Our CEO Vicky Bullen talks to Utility Week about how brand will be all-important to the big six companies wishing to hold on to their market share in the digital-first world of automatic switching.
Two years ago the government introduced a policy to make it easier to switch provider, and to its credit consumers are switching more than ever as a result.
With a more level playing field, the number of disruptive new energy providers has burgeoned, the tanks of tech-savvy challengers like Octopus and Robin Hood parked on the lawns of the big six. Competition has driven down prices and improved customer service. But according to consumer group Which?, two-thirds of its members have still never switched energy suppliers.
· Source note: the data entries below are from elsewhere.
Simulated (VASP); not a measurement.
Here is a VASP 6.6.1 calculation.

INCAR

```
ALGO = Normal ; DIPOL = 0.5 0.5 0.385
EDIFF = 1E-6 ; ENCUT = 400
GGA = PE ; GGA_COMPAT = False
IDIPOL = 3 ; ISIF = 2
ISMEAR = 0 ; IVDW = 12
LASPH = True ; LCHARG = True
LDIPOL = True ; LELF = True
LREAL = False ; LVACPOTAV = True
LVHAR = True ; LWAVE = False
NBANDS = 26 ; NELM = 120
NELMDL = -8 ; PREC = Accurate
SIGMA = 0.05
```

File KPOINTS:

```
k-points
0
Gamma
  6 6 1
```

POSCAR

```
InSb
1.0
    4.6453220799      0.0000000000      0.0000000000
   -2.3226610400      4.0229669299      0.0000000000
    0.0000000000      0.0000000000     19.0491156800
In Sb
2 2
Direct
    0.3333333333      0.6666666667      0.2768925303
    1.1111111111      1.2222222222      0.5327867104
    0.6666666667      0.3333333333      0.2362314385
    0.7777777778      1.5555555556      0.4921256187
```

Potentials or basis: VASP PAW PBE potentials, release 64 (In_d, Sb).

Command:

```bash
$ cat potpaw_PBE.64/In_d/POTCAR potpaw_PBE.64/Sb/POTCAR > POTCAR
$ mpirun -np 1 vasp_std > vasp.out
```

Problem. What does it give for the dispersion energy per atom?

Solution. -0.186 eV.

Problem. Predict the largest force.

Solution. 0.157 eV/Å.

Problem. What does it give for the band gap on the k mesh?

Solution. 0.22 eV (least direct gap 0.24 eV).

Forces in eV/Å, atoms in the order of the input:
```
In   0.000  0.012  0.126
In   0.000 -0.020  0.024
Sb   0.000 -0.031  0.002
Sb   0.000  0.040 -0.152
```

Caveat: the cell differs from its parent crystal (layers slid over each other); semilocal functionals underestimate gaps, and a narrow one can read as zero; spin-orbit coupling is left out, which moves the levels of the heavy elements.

Great news for the big six, no doubt. Eon was first to announce that its tariffs would rise to essentially the maximum permitted under the newly introduced price cap and the other five have followed suit. But this gravy train won’t last. Profits at Britain’s biggest energy firms fell from £1 billion to £900 million in the face of tough competition, and their market share dropped to a record low as more than a million customers left them for smaller challenger companies.
Despite switching being easier the process still requires a fair amount of manual input – especially through traditional price comparison services like Compare The Market or Uswitch. But some new firms offering automatic switching are disrupting the sector, ensuring consumers are always on the cheapest rate possible.
Switchcraft, for example, is an online service where customers enter their details once and are automatically moved to the best possible energy deal. Monzo offers a similar service, as does Flipper, which promises to take care of the “tedious and complicated process of energy switching for you”.
Backed by serious marketing, these services all promise to lower rates by hundreds of pounds a year. And this presents a challenge for the big six. When switching becomes a wholly automatic process from which the consumer is detached, it risks eroding the relationship with the originator brand. The big six need to provide a reason for consumers to not look elsewhere.
Cost, convenience, technology and customer service will carry them so far. But they need to double down on brand – to improve their image and prove that their decades of insight and experience are enough of a differentiator to combat the start-ups’ promises. Brand is about more than logos and identity. It means providing a great experience. Ensuring employees are engaged, willing and able to answer customers’ questions. To be useful and positive; adapt to stay relevant. There’s little doubt the big six’s market share will continue to erode. Just how far is up to them.